In late January, we learned that millions of financial records were leaked from Texas-based data firm Ascension because its contractor, a New York-based document management startup, had misconfigured several Elasticsearch and Amazon S3 storage servers, leaving them with no password required.
Outsourcing helps organizations to stay on the edge of competition and optimize costs; startups, in particular, often provide organizations with digital technologies that help them make better products and deliver faster services. However, outsourcing increases risks to sensitive data because it requires companies to expand their digital ecosystems. Organizations are often not fully aware of how secure the business processes of company they outsource to are, but they are still held responsible in case of a data breach. Therefore, every company should take a risk-based approach when developing relationships with contractors of any size, and avoid making the following five major mistakes.
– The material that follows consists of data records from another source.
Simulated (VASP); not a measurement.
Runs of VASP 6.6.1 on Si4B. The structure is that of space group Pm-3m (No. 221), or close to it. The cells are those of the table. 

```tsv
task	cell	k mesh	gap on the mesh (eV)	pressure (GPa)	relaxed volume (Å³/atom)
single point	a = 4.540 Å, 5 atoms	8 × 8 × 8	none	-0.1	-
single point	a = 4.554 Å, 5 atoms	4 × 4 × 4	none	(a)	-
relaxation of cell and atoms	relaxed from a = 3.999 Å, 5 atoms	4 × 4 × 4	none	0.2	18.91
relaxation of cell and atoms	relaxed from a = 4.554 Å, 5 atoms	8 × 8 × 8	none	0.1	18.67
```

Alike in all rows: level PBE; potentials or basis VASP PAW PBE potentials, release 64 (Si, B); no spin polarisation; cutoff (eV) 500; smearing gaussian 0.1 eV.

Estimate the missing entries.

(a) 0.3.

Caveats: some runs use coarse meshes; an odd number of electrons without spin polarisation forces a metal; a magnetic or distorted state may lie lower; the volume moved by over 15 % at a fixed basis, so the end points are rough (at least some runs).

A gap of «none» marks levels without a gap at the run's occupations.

Mistake #1. Poor third-party relationship management
Even if your company patches its systems regularly and provides cybersecurity training for all employees, your contractors might not practice similar security routines, which could leave an interconnected system open to attacks and data leaks. For example, a contractor’s employee might fall for a malicious email, enabling hackers to access the joint network and steal your sensitive data.
Therefore, it’s critical to vet potential partners thoroughly. Define a set of security requirements for contractors and include them in every legal agreement. The requirements should cover all the contractor’s workflows and environments that are involved in processing your data.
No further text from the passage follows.